Discoverability (continued...)
[Image: search]The internet is really just a big jumble of information, and the only way things are really tied together is with search.
Yahoo! was the first to do it and Google was the first to make it cool, but searching online is nowhere near as good as it needs to be if it’s really the only way to get around.
More and more the internet has become a place where we expect that everything exists - generally speaking, if there’s a question, someone, somewhere, at some point, has posted the answer in little digital bits. The problem is finding it.
Blogs are the next step in making things discoverable. Little, personal funnels of information and opinion that, if carefully surfed, can get you practically anywhere.
But the problem is that blogs don’t have a good discovery mechanism themselves. The vast majority of the blogs that I read turned up in my feedreader (or rather, my bookmark toolbar, since I’ve stopped using a feedreader) because someone told me about them.
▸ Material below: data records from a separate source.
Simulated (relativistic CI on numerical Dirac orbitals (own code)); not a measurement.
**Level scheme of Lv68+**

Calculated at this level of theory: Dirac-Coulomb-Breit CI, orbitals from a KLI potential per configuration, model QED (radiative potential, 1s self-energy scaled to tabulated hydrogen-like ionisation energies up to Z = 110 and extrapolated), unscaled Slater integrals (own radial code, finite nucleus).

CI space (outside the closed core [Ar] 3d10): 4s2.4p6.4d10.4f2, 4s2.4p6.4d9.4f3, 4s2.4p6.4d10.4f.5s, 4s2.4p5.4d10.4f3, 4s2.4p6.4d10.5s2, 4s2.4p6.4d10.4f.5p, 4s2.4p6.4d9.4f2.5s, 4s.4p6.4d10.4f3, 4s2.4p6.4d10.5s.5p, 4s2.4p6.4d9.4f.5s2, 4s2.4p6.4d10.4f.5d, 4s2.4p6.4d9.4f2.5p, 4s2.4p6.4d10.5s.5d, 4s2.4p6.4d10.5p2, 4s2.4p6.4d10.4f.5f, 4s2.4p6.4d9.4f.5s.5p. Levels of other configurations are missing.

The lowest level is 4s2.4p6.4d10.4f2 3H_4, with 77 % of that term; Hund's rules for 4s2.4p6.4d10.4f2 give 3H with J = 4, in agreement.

I’m all for personal recommendations, but how sad is it that the number one discovery method for things online is offline?
What is there besides search?
Directories. Portals. High profile pages (blogs or news sites). But the internet isn’t like music, where you have a (reasonably) manageable category - anyone can throw up a new site anytime (and people frequently do).
Yahoo! tried to keep the web directoried for ages. They still have a directory, but it’s not their main vehicle anymore. There’s the DMOZ, but they’ve got some werid restrictions and copyright issues that keep some sites off the list. And anyway who wants to browse the web by directories? Not me.
So what we probably need is a massively huge Amazon.com for web sites, where each site has their own little spot in the database, complete with “people who liked this site also liked this one”, a little summary and screenshot, and mini-reviews from like-minded sojourners.
Think that’s the next step in search?